Anders429 / word_filter

A Word Filter for filtering text.
Apache License 2.0
1 stars 0 forks source link

Repetition Priority #79

Closed Anders429 closed 3 years ago

Anders429 commented 3 years ago

When handling repetitions, transitions along normal paths should be given priority. For example, a WordFilter over the word "foo" can match the input "fooo" in two different ways: the two letter 'o's can be taken first, or one 'o', the repetition, and then the second 'o' can be taken.

This presents a couple of problems. The main one is in trying to resolve #78. The input "foo or bar" (from that issue's example) becomes impossible to detect correctly, because of the ambiguity in repetition resolution. Another issue is ID blowup on inputs with an arbitrary amount of repeated characters (e.g. "fooooooooooo...").

There should be some sort of priority in traversing repetitions. A repetition should not be traversed if there is a valid c_transition that can be traversed first. Care needs to be taken to make sure that the valid c_transition resolves to a state that has a take_repetition flag set (otherwise it would be a larger grapheme). This way, both of the above issues can be resolved.

Anders429 commented 3 years ago

This wasn't actually too hard to solve, although it unfortunately adds more complexity to the already-monstrous State::transitions() method. While traversing along a char, I've added in a "look-ahead" check before creating a repetition transition. If the next state also has an edge on the same char, the next state has the into_separator flag, and the next-next state (along the same char path) has the take_separator flag, then we do not create the repetition transition.

This works because it ensures that the repetition can still happen in the future, which means that we can defer it now. This also fixes #78, allowing the test case there to work, since the repetitions are handled last.

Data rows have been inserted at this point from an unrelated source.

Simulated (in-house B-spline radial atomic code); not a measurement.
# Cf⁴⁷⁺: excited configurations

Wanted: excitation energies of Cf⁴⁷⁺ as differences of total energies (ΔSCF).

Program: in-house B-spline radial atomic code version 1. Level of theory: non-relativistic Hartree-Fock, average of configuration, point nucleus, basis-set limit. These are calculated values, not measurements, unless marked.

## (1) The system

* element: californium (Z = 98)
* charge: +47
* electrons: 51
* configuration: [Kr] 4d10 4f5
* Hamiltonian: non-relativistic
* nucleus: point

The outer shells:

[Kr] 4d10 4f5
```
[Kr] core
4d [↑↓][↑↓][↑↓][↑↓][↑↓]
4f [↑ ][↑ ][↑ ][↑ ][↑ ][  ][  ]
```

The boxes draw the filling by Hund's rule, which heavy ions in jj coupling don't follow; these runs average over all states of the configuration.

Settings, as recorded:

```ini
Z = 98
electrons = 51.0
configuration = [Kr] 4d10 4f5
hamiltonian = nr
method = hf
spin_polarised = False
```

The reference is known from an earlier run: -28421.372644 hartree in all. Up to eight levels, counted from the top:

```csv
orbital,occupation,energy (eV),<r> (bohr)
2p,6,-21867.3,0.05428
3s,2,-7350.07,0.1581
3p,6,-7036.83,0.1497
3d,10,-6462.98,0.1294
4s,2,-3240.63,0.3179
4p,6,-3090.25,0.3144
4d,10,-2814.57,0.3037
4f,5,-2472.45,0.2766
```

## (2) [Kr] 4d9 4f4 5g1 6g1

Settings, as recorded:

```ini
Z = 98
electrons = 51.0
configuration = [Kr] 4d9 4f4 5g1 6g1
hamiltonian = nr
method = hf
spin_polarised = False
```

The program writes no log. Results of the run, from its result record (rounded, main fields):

Side note: it may be better to check that the next state's into_separator flag matches the current state's, rather than just checking that it's on (although it should be on if we are entering a separator at all), and to check that the next-next state's take_separator flag matches the next state's take_separator flag, just to ensure that the state's are indeed equal. This really shouldn't matter with the current state of how the PDA is generated, but it may matter in the future, so I'll leave this note here just in case problems arise later, so that this solution can be attempted.